Some time back I made myself a really pretty painted chicken egg. For me, it was a spiritual item to signify change, growth and rebirth. Even without the spiritual significance, it’s a beautiful item and a project that anyone could do. I figured it was about time to teach the world how I made it.
What you’ll need: An egg (I used a jumbo chicken egg) I piece of 18 gauge wire, some aluminum foil, some acrylic paints, a can of clear spray lacquer, a small drill bit, some crap paper, a paint brush, some sand, some polymer clay, fiber-fill stuffing – (Yes, I know these are not specific amounts, I didn’t measure during creation. Sorry abut that.)
First you need to drill two holes into your egg, one on each end. You have to be super careful doing this so that you don’t break the egg. I etched a mark into each end with a needle so that the drill bit wouldn’t slip, then rotated the bit in my fingers to slowly drill the hole. I don’t recommend using a power drill or Dremel unless you have nerves of steel and very steady hands. Don’t make the holes too big.

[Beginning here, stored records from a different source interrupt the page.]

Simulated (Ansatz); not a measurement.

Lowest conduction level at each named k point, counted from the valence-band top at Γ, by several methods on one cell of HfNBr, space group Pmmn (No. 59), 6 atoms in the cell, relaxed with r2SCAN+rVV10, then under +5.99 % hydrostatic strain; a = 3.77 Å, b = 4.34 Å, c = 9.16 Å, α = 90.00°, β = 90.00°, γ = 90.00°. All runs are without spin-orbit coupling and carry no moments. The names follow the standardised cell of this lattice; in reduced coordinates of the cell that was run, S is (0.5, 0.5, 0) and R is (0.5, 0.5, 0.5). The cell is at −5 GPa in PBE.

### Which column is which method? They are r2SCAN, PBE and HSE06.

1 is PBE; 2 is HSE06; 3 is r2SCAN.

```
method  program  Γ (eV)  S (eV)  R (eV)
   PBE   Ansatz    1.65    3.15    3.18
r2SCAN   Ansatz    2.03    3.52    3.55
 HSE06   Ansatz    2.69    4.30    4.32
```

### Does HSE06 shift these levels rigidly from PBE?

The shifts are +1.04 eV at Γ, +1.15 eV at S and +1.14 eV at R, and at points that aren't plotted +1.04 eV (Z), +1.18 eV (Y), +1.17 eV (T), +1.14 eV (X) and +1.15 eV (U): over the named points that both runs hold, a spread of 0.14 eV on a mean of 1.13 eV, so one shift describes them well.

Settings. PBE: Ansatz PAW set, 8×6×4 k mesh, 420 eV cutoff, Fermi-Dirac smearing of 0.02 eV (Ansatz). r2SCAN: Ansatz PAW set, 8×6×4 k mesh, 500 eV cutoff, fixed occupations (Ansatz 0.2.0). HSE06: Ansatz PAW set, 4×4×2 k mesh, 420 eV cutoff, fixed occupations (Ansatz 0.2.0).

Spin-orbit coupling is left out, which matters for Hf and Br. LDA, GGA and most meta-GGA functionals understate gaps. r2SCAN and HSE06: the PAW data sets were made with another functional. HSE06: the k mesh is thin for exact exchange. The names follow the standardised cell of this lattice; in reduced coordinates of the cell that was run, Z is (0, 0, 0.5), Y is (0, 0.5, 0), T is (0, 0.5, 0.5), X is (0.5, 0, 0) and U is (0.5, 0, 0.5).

Next you’re going to take the egg and hold it over a bowl to get the center out. Take the wire, which needs to be a few inches longer than the egg, and slip it in one hole and out the other. Now you’re going to move that wire up and down really fast. Be careful not to pull it back inside the egg and whack it around. Keep one end poking out the bottom and into the bowl. This will break up the insides and make them slide out of the egg. It is not a fast process, but it works and doesn’t require the lung power of blowing out the egg.
After you have the egg as empty as you can get it, you’ll need to wash the egg. Be very careful, and use warm water to clean the egg. I covered the top hole and ran water into the bottom hole, swished it around, then let it drain out. I did that a few times before setting it in the dish drainer to dry overnight.
The next step is filling the egg. This is a slow process. First, use a small bit of clay to plug the hole in the top of the egg. use something flat to smooth it off as much as possible. Flip the egg over and you’ll fill from the bottom. What I did was to make a bunch of really thin snakes out of some scrap clay. I slid each snake into the hole in the egg, and shook it to settle it down. After every few snakes, I used a paper funnel to get some sand into the egg and shook it to make it stick to the clay. (If you’re doing this as a magical item, the filling process is a great time to focus on your intentions for what the egg will bring you.) I kept doing this over and over until the egg was full enough to please me. I could still hear the contents moving, but not a lot. Then I plugged and smoothed the bottom hole.
After this I baked the egg. I placed it in a bed of fiber-fill stuffing on a baking pan and baked it for 15 minutes at 250 degrees. When it was done I set it out to cool for a couple of hours. If needed, you can gently sand the ends where you put the clay in, just be careful not to damage the shell. Luckily, I did mine really well and the ends were totally smooth.
After the egg is filled you’re going to want to use your brush to paint on whatever base color you want to use. I chose black for mine, but you can use whatever you like. (If this is a spiritual item, you should choose either your favorite colors, or colors that align with your intention.) To keep from messing the egg or my hands up I placed the egg in a shot glass, then painted as much of the egg as I could without touching the rim. I let that dry then flipped the egg over and did the other end. Then I did another coat, making sure that there were no seam lines in the paint. Then let that dry too.
Now we’re on to the decorative paining. What you need to do is crumple up several pieces of aluminum foil. Crumple some tightly, some loosely, and have several balls for each color you want to add on, as they will crush with use and you have to toss them. Pour small amounts of paint onto your scrap paper (I used a sheet of card stock) and dip a ball into it. Blot it a bit on the paper, then start tapping it onto the egg. You’ll have to play around with how hard to tap and how often. You can practice on the paper if you’re not sure how it will look. I used three different shades of blue on mine, two of them being metallic, to get the desired effect. You can do as you see fit. Let the egg dry between color to make sure that they don’t smudge or blur.
If you want, you can add veins and splatters to the egg. After my second layer of blue I took a fine brush and made some delicate gold veins here and there. I also used a large, soft brush to splatter tiny drops of gold all over the egg by flicking the bristles with my finger, then I did the final layer of blue.
Once you’re satisfied with the paint job, you’re going to do the gloss coat. For mine I put it in a bed of fiber fill stuffing and sprayed what I could see. after that dried I flipped it over and did the other side. I did three total overall coats to get it really shiny and add durability.
So there you have it. That’s how you can create your own magic egg. I highly recommend these if you’re doing any growth or change magic. I put mine in a small candle holder on my altar, and it has gained an amazing charge. I hold it whenever I need a boost for positive change in my life. Of course, you don’t have to be spiritual to make one of these. You could easily use this tutorial just to make decorative eggs for yourself or as gifts.